In Celebration the Sisters say Thanks

October 18, 2010 10:30 am
St Mary MacKillop’s Sisters Say Thanks to Australia and the World
Mary MacKillop has become Australia’s first saint and the congregation of religious sisters she co-founded, The Sisters of Saint Joseph, are expressing their thanks to people around the world for the enthusiasm they have shown in the canonisation.
Acting Secretary General of the Sisters of St Joseph, Sr Monica Cavanagh, says the canonisation of St Mary MacKillop of the Cross is a truly global event.
“We have sisters in Australia, New Zealand, Peru, Ireland, Scotland, Brazil and East Timor but we know that people in many other countries are also fascinated by the life and work of this truly Australian woman. We are overwhelmed with the response,” says Sr Monica.
Over 15,000 people travelled to Mary MacKillop Place in North Sydney, the mother house of the Sisters of St Joseph, with crowds of pilgrims prayed at the tomb of Mary MacKillop.
“The tomb of Mary MacKillop is a place of pilgrimage for countless people from diverse ethnic and religious backgrounds. It is impossible to stereotype a pilgrim to Mary MacKillop Place.
“If you had to identify what they all have in common, it would be the inspiration they find in the life of Mary MacKillop to help them in their own lives.”
As well as Mary MacKillop Place and St Mary’s Cathedral in Sydney, celebrations were held in all state and territory capitals, as well as the South Australian town of Penola, where Mary MacKillop established her first school under the guidance of Fr Julian Tennyson Woods.
A special feature of the day was the television broadcast of the canonisation ceremony from Rome, on large screens at locations around Australia. The ceremony in Rome was presided over by Pope Benedict XVI, with Sisters of St Joseph and other Australians involved in the ceremony.
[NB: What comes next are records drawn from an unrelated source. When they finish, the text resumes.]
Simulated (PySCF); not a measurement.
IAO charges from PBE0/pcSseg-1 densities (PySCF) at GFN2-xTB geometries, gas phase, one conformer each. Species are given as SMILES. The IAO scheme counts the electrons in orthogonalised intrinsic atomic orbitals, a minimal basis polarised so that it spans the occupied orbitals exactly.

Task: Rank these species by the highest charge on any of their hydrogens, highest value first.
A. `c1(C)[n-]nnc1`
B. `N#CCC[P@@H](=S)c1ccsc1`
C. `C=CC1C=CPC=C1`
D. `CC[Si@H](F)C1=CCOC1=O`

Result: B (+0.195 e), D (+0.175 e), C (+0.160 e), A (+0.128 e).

Sr Monica Cavanagh has also paid tribute to the regional centres that organised celebrations for Mary MacKillop’s canonisation.
“We are so appreciative of the countless small towns and communities that have held their own celebrations. These are the places where Sisters of St Joseph have worked in the past or still work, supported by local people inspired by Mary MacKillop.
“Many of our sisters themselves come from those regional communities and the bonds are very strong.”
Mary MacKillop may now be now formally known as Saint Mary of the Cross MacKillop but in Australia, most will refer to her simply as Saint Mary MacKillop.
“We certainly don’t mind if people just call her Mary MacKillop. I’m sure she wouldn’t mind one bit,” says Sr Monica.